Many people fear probate as much or more than death itself.
It reminds me of the quote by Steve Jobs,
No one wants to die. Even people who want to go to heaven don’t want to die to get there. And yet death is the destination we all share. No one has ever escaped it. And that is as it should be, because Death is very likely the single best invention of Life. It is Life’s change agent. It clears out the old to make way for the new.
Probate is the method by which a deceased person’s assets are distributed after paying creditors for the deceased person’s debts.
The US version of probate stems back to the Common Law Courts of England as well as the Ecclesiastical Courts and the Courts of Chancery. For non-lawyers and even for lawyers who don’t remember their law school texts those terms are confusing, but they relate to which courts distributed property. In the feudal times of King Henry VIII, Common Law Courts disposed of real property and Church or Ecclesiastical Courts disposed of personal items. Because it was viewed as a sign, most people had will in the Medieval Ages, at least they did in England. Enough of the history lesson.
US Courts have usually not had to deal with the complexity of which part of the will could dispose of what asset in which court. Where could the creditors go to compel an executor or personal representative to pay a just debt? Those were some of the confusing questions people encountered in feudal probate.
Nevada has four varieties of probate, with also other methods of distribution.
First, if an estate that is subject to probate does not exceed $100,000.00 for a spouse or $25,000.00 for a non-spouse heir, a simple letter conforming to statute will allow a bank to pay the funds to the beneficiary.
Second, if after debts are taken care of, an estate that is subject to probate does not exceed $100,000, the estate can be set aside to the surviving spouse or children through an abbreviated petition and one hearing.
Third, for estates subject to probate exceeding $100,000 but not exceeding $300,000.00, a summary method may be used, which lasts not less than five months, assuming there are no disputes or contests.
Fourth, for estates exceeding $300,000.00, there is a full administration, lasting between six to eight months.
As mentioned above, probate can be timely. Probate can also become very expensive. Typical costs of probate ranges from three to five percent (3% to 5%) of Gross Asset Value. Sometimes depending on circumstances, the costs can be less, and other times, if disputes are involved, the costs can be considerably more.

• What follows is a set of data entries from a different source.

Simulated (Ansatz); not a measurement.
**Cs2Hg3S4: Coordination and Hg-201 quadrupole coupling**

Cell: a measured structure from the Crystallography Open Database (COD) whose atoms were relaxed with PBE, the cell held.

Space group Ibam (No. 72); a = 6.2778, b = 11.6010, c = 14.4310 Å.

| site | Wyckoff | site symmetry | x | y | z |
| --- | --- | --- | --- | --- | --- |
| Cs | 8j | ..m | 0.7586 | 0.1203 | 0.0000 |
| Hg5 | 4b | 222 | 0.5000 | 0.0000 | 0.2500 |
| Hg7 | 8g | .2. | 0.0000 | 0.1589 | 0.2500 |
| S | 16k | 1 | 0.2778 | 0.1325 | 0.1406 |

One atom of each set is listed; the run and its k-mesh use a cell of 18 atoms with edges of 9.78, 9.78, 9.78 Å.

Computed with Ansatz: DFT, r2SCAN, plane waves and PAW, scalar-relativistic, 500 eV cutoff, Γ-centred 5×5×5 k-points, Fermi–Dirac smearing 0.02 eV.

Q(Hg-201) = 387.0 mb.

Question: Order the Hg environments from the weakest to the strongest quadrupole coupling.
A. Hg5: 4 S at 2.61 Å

The probate process can significantly reduce the value of an estate, if disputes are involved. For instance: for an estate worth about $132,000 that was contested by a disgruntled heir (who actually had her own benefit reduced) the probate cost about $32,000; and a very large estate, where the mismanagement of affairs and attorneys’ fees whittled an estate worth $52 Million Dollars down to $1 Million Dollars.
Many people believe probate doesn’t affect them, because either they are going to die soon, or they don’t have much money. Years before the economic collapse of 2007-08, an old estate lawyer’s study revealed the average estate to be worth $325,000. So most people die with an estate, which would be subject to probate. Today, it may be different, but for those more likely to die, meaning those over the age of 65, the average American in this age bracket has at least $232,000 in assets. In other words, many people have estates subject to full probate.
Alternatives exist to probate. And surprisingly, there are times when probate may be advisable. For example, if somebody ill-advisedly, purchased real estate with a spouse under the title of joint tenancy with right of survivorship, that title can deny the surviving spouse the full step up in tax basis if there has been substantial appreciation.
Most people who have researched probate avoidance are familiar with revocable inter vivos or “living” trusts. These are instruments which if properly constructed and funded will avoid probate for a fraction of the probate costs. Other planning strategies can be employed to maximize gifting, while avoiding probate.